Star Gazing: Taking astronomy underground – BCLocalNews
We put our radio telescopes in valleys that screen them from man-made interference, but where there is a good view of the sky. Our optical telescopes get put in dark places, often on top of mountains, above the part of the atmosphere that makes the images shimmer, and of course, once again with a good view of the sky.
It, therefore, sounds counterintuitive to put astronomical instruments underground, usually as far down as possible, or deep in the Arctic or Antarctic ice. We have also put instruments in the deep ocean.
As we move around in our daily lives, huge numbers of high-energy particles are sleeting through us, producing no noticeable effect, and doing us no harm.
These particles are called neutrinos since they have no electrical charge. They also have almost no mass and travel close to the speed of light. Since they pass through matter as though it does not exist, it is very hard to make anything that can detect them. However, on very rare occasions a neutrino does interact with an atom. In this case, “rare” means one in 1E36 (one followed by 36 zeros) neutrinos passing through the Earth may actually hit something. When this happens, the result is a tiny flash of light. Considering their extreme elusiveness, why bother trying to observe neutrinos at all?
Actually, the reason we want to do this is also the reason they are hard to detect; they pass through anything and are almost totally unaffected. For example, they provide the only direct way we can look into the core of the sun and other stars. The energy produced in a star’s core has a long, circuitous trip to the surface of the star (its photosphere) before being radiated into space. It gets passed from one atom to another so that after bouncing from atom to atom for around 200,000 years, it radiates off into space. By that time it carries very little information about the processes that produced it, or even perhaps whether that energy process has changed. However, energy production in stars also produces neutrinos. These escape from the star with no problem at all, so that when we observe them, we are seeing things produced mere minutes ago. There are other high-energy processes taking place in space which produce neutrinos; these include supernova explosions and things taking place close to black holes. If we have a scientific need to detect them, how can we do that?
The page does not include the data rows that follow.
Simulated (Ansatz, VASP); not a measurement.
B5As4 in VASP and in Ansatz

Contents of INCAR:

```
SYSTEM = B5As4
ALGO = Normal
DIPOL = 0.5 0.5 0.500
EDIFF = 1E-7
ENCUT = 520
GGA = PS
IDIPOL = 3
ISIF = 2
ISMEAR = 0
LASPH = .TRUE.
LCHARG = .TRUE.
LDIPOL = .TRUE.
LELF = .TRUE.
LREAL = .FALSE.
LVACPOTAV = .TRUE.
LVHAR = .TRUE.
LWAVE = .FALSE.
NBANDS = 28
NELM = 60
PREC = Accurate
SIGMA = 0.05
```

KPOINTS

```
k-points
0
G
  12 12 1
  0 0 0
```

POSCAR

Typically we want a huge number of atoms, with detectors watching them to pick up those faint flashes produced when a neutrino gets caught. A really huge volume of clear liquid or solid, surrounded by detectors would do the job. For example, the Sudbury Neutrino Observatory, located 2.1 kilometres underground in a mine near Sudbury, Ont., consists of a big spherical tank containing over 1000 tonnes of heavy water, with the inside wall covered with around 9600 light sensors. Other neutrino detectors consist of arrays of sensors buried in ice, or at the bottom of the sea. We have to put our neutrino telescopes far underground, under ice or underwater to block out the other particles arriving from space. Even then, our preferred observing direction is downwards, through the rest of the thickness of the Earth. Anything managing to reach the detector through the diameter of the Earth will almost certainly be a neutrino. Moreover, the light flash can tell us the direction in which the neutrino is moving. These elusive particles are proving to be a powerful tool for studying places we cannot observe in any other way. It is intriguing to consider that we make these observations from deep under the ground, ocean, or ice caps, looking downward.
Look for Mars low in the predawn glow and Jupiter and Venus low in the southwest in the post-sunset glow. Saturn is low in the southwest after sunset. The moon reaches last quarter on Nov. 19 and will be new on Nov. 26.